Read My Lips > Global Trade
Protectionism — Strangling Global Trade?

By The Globalist

India, China and the United States will still be the world's three most populous nations in 2050. But there will be plenty of demographic change in other countries, given that 99% of future population growth is going to occur in developing countries. We wonder: Which country will be home to the fourth-largest population in 2050?

What is the challenge for developed countries?

"We ask that the West abandon its neo-mercantilism — its hoarding and protectionism. We ask for equitable access to the world's markets."

(South Africa's President Thabo Mbeki, June 2004)

"You've got to threaten protectionism to avoid protectionism."
(Fred Bergsten, director of the Institute for International Economics, May 2005)

Do some Western leaders agree?

"Let us make these unacceptable trade subsidies history. Let us make developed country protectionism history."

(Gordon Brown, Britain's Chancellor of the Exchequer, July 2005)

Which double standard has long irked development specialists?

"It is incongruous, to put it mildly, that the industrialized countries that created an international economic architecture after World War II should reinforce protectionism in their home markets — while preaching the principle of open trade to developing economies."

(Jean-Pierre Lehmann, professor of political economy at IMD, December 2002)

Is today’s world trading system the continuation of a historic process?

"Protectionist barriers and other obstacles to balanced trade — aggravated by the concentration of investments, knowledge and technology — have followed colonial domination."

(Brazil's President Lula da Silva, October 2004)

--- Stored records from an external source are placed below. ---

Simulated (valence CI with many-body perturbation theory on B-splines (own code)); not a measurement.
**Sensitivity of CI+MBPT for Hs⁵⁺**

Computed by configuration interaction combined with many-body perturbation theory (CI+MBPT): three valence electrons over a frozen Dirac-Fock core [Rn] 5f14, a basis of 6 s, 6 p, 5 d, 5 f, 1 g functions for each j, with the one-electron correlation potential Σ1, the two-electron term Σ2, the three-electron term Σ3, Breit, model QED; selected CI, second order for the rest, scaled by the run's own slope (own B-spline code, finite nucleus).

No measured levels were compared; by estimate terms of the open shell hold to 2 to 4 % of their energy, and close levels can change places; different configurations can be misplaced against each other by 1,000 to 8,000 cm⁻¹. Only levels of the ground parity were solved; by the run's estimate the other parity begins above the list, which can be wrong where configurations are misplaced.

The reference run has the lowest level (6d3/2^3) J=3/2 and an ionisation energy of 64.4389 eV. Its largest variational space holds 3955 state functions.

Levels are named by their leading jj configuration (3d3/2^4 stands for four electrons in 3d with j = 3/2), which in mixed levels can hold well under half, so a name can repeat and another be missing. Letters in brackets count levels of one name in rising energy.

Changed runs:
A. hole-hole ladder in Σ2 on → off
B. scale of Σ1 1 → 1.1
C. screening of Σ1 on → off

And yet, isn’t protectionism a global problem?

"I know of no country where the constituency for protectionism takes long vacations."

(Tomaso Padoa-Schioppa, European Central Bank vice president, March 2004)

"Let us make these unacceptable trade subsidies history. Let us make developed country protectionism history."
(British Chancellor of the Exchequer Gordon Brown, July 2005)

Do people proudly wear the "protectionist" label?

"Nobody ever wants to be called a protectionist."

(Daniel T. Griswold, director of the Cato Institute's Center for Trade Policy Studies, January 2004)

How does the new head of the WTO view the issue?

"The real challenge that the World Trade Organization faces is no longer the anti-globalization movement — but rising protectionism in Europe and the U.S."

(Pascal Lamy, incoming director-general of the World Trade Organization, May 2005)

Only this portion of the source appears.